P5B.1 The influence of a small lake on the mesoscale flow in a boreal forest boundary-layer

Wednesday, 9 August 2000
Michael Tjernström, Stockholm University, Stockholm, Sweden; and P. Samuelsson

Many studies have reported on non-classical mesoscale circulations, forming as a consequence of surface heterogeneity. Obviously typical scales and types of the heterogeneity and the strength of the background forcing must govern such formations. An important example is that of a lake in an otherwise homogeneous landscape. In climate models, the majority of the Earth's lakes are sub-grid scale but may act as effective moisture sources. Resent experience from regional climate modeling in Sweden indicates that the abundance of lakes here must be considered for a proper representation of the regional climate.
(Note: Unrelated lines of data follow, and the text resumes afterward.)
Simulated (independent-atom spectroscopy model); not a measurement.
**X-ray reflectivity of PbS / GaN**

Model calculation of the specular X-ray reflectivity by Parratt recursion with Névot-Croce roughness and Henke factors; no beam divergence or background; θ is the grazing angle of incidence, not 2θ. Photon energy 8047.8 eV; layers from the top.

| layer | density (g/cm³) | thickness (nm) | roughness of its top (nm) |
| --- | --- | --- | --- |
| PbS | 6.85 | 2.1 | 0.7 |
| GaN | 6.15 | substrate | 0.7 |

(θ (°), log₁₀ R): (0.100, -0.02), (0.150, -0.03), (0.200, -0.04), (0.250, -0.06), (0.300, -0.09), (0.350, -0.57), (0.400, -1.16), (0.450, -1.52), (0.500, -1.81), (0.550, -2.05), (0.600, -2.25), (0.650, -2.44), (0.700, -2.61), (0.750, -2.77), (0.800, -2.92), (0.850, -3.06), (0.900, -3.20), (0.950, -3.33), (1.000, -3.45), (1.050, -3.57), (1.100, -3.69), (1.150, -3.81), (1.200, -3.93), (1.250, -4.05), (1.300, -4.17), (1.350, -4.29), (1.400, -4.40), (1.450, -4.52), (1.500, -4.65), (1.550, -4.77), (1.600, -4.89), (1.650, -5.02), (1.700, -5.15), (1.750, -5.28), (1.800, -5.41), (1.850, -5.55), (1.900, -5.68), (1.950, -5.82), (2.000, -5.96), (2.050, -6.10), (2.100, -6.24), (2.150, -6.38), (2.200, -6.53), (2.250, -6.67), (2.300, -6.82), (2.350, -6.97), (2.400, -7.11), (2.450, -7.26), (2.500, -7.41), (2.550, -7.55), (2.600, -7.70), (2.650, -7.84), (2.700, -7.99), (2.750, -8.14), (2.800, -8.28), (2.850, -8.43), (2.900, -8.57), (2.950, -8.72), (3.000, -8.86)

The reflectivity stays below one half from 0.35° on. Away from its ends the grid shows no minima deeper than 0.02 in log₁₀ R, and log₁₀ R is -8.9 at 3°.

This study focuses on the patchy mid-Swedish landscape in the boreal forest zone, with forest and agricultural land heterogeneously mixed. The background is from CFE-1 of the NOPEX experi-ment in Sweden. The core of this study are quasi-idealized model simulations of the flow over Lake Tämnaren, based one well documented day, June 13, 1994. To avoid ambiguity introduced by aspects of the land-surface scheme, temperature and humidity at the lower model boundary are prescribed. A simple time-dependent function for temperature and fraction of potential evaporation is found for each major land-cover type, and fitted to observed data at sites large enough for the model grid to be homogeneous. At the remaining grid points, with a mixture of surface types, specification uses a weighted area-average. After a validation using tower data and radio soundings, the background flow is altered in a series of sensitivity runs.

Lake Tämnaren is a 5x10 km large lake in northern Uppland, Sweden. It is relatively shallow, but aircraft measurements show that the lake has a significantly different surface temperature than the surroundings. In most flights, effects of the lake were visible in 100 m flight-level data. The simu-lations indicate that major effects on the flow by the lake, e.g. formation of a lake-breeze, are lim-ited to days with low winds and significant solar heating. During most conditions the effects of the lake were weak during daytime and stronger during nocturnal conditions. The main effect is in-duced by roughness differences while the effect of thermal differences were indirect.

At night, the lake surface is warm and the surrounding boundary layer is stably stratified. This causes a convective internal boundary layer. The air accelerates when flowing out over the smoother surface; this acceleration is intensified as the vertical transfer of momentum becomes more efficient. This produces divergence on the upstream half of the lake and convergence at the downstream shoreline where the air is decelerated. The corresponding vertical motions distort the flow aloft so that the air at ~100 m senses a "thermal slope" over the lake, reducing the wind speed. In the simulations, there is a dipole pattern below 100 m while above 100 m there is convergence.

During daytime conditions, the situation is opposite. Stable stratification over the lake inhibits vertical momentum, which counteracts the direct effect of the roughness and the dipole pattern is weakened, while conditions over land are convective. Only rarely, with low wind speeds, can a real lake-breeze circulation develop.